[lbo-talk] That '70s Feeling

Ricky Page rfpage2008 at yahoo.com
Wed Sep 8 09:52:52 PDT 2010


Amen CB, some of those sixties activist just don't get it. Did the working-class desert the left, or did the left desert the working-class ? That's the only question we can ask at this point in history.

________________________________ From: c b <cb31450 at gmail.com> To: lbo-talk <lbo-talk at lbo-talk.org> Sent: Wed, September 8, 2010 12:21:32 PM Subject: [lbo-talk] That '70s Feeling

When blue-collar pride became identity politics / Remembering how the white working class got left out of the New Left, and why we're all paying for it today

BY JOAN WALSH Sept. 6, 2010 Salon.com http://www.salon.com/news/opinion/joan_walsh/politics/2010/09/06/when_blue_collar_dreams_became_identity_politics/index.html

The great political failure of the 1960s was the New Left's inability to bring the labor movement into its great liberationist tent. . . .
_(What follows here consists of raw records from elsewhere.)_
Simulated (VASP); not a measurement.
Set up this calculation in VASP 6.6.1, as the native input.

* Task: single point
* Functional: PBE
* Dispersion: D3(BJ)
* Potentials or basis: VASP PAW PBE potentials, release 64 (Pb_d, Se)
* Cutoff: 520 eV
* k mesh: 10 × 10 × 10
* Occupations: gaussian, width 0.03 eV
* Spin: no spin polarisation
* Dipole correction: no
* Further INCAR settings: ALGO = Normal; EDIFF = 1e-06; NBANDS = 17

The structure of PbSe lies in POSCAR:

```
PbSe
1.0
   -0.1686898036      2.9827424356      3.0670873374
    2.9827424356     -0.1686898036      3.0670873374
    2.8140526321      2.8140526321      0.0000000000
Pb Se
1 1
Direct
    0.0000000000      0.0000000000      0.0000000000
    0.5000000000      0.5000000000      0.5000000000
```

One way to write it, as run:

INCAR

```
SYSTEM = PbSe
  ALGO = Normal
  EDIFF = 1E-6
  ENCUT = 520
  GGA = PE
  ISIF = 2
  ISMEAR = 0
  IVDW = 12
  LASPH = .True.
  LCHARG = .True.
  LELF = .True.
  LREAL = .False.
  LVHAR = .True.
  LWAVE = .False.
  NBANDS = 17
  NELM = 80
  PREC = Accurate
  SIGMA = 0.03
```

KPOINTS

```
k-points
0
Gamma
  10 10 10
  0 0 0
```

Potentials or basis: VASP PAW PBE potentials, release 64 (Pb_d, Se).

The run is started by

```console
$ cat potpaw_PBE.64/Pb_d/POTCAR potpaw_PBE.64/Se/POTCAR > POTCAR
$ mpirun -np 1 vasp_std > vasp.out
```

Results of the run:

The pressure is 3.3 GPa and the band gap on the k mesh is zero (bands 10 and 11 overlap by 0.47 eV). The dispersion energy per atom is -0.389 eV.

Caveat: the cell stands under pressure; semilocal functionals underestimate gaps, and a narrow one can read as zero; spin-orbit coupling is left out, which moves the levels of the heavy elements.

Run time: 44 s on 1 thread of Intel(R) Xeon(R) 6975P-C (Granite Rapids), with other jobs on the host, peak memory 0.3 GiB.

Still, the inability to forge a political movement that was as much about class as race and gender rights haunts the United States today. We saw the shadows of that struggle even in the 2008 presidential campaign, as supporters of Hillary Clinton and Barack Obama traded charges of "racism" and "sexism," but few paid attention to the increasing openness of white working-class voters, especially men, to pick a Democrat again in a time of profound economic crisis. We see it today in the hostility of many Democrats, and the resistance of the Obama administration, to backing aggressive government action to address the continuing unemployment disaster. The decline of the labor movement hobbled the Democratic Party, and so far nothing has come along to replace it, to represent the great majority of Americans who are disadvantaged by the ever-increasing power of corporate America and the wealthy. If you want to understand how we got here -- how the Democrats' New Deal coalition shattered in the 1970s, and why progressives are still picking the shrapnel out of their political hides -- you must read Jefferson Cowie's "Stayin' Alive: The 1970s and the Last Days of the Working Class." If you missed the 1970s entirely, or only remember it as a child or teen (as I do), you'll learn a lot. If you lived through it, you might come to think about it all very differently -- the missed opportunities, and what they say about our own time. Plus, this isn't an eat-your-spinach review, it's a fun read with cultural insight that makes connections I hadn't, from "Saturday Night Fever" to "Dog Day Afternoon," Bruce Springsteen to Devo.